Just copying and pasting the Gearslutz announcement...
It sounds fantastic. Check out the Youtube video. This has been all over the place on bass, vocals, and guitars during the beta. Very thick sound. Super groovy. No hold control, but not needed IMO due to the wider range of Attack and Release options.Kush’s Newest Secret Weapon is…
Very, Very Old
from Lisson Grove Digital by Kush
Get the thick, fiery tone heard on Pink Floyd, The Beatles, and countless other classics.
$99, No Ilok Dongle Required, at The House of Kush
Note: Abbey Road in no way endorses this plugin, its creators, or the use of Kush (while mixing or otherwise…)
AR-1 is a variable-mµ tube compressor whose roots are in the raucous 50’s, yet it enjoys a posh, tea-sipping British image thanks to its use at the legendary Abbey Road Studios in the late 60’s, on the later Beatles and earlier Pink Floyd records.

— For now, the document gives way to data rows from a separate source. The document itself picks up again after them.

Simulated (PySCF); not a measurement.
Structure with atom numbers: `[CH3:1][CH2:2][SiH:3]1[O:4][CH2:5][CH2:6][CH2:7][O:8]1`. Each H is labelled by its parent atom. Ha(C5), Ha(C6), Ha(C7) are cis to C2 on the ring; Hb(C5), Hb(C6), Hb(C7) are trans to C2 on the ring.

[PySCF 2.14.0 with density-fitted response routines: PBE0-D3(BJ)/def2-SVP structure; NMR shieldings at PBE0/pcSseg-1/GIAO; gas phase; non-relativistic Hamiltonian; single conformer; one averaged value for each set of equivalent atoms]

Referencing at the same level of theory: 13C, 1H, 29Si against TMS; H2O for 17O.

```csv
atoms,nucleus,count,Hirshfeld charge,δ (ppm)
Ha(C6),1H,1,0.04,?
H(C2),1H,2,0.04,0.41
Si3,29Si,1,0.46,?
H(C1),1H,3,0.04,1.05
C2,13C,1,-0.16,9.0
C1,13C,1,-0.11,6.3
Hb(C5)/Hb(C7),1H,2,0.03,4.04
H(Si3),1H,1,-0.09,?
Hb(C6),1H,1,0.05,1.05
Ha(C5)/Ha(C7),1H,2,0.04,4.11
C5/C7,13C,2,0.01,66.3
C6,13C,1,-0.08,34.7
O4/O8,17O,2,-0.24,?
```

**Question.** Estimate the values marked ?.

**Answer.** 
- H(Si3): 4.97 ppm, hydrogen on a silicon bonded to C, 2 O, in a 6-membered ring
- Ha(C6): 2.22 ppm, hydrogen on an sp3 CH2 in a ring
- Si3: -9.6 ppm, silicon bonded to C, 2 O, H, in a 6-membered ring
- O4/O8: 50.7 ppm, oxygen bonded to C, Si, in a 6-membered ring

At its core, the AR-1 is a modified EMI RS124 and, in fact, was originally named ‘R-124’ until Abbey Road’s legal team crashed the party. Ironically, the EMI RS124 was itself simply a modified version of another company’s product, the venerable Altec 436 compressor. Make of that what you will!
The AR-1 plugin enhances the functionality of the hardware as only a plugin can. For starters, you can see the actual values of the controls. The release is fully variable as opposed to stepped, although you can click directly on Releases #1-4 to emulate the legendary “Beatles” timings of the original analog.
Both the attack and release also have the ability to go much faster than the hardware. Having the full range of modern release times eliminated the need for the ‘Infinite Hold’ feature of the original, and made the plugin much simpler to use when going for heavily compressed sounds.
The Tone knob has been reinvented to allow the plugin to fix common digital sonic issues (too much bite and not enough beef) rather than common analog ones (too much beef and not enough bite).
There’s a 60Hz sidechain switch added to reduce unwanted pumping, and an IO Gain link to mitigate the dramatic volume swings that happen when driving the Input.
Finally, the Threshold knob can fully disable the compression while retaining the input and output circuitry, which can then be driven into some of the loveliest distortion this side of the pond.
A common gripe about plugin compressors, and digital sounds in general, is that they’re “too fast.” Even when a plugin’s attack time measures identical to the hardware, it generally sounds markedly different and is both too aggressive and not ‘firm’ enough, with excessive high frequency energy and a lack of low end muscle.
AR-1 solves that problem and represents a significant step forward for Kush’s modeling of analog compressors, featuring a new and (as far as we know,) industry-first method for calculating and applying not just the speed of the attack and the release, but their taper as well.
This new algorithm affects not just the compressor’s ‘action’, it also has a profound effect on the psychoacoustic perception of the tone of the compression. Warm and smooth, arguably the most overused marketing terms in the audio world, really do apply in this case.
AR-1 is a gentle beast that’s still capable of cooking a sound to a deliciously charred crisp, so be adventurous and see where she’ll take you!
Gregory Scott - ubk
$99, no iLok dongle required!
Find out more at The House of Kush
Gain staging (and the IO Link) is a little weird: increasing the threshold will up the gain on this unit, so start with threshold. After you dial that in, adjust the output gain down to compensate. Once you've level matched, you can use the IO link switch to experiment with different input gain levels and not have the gain jump around too much. The idea is to push the input for saturation as needed The Tone knob is no joke either. Sounds great in both directions!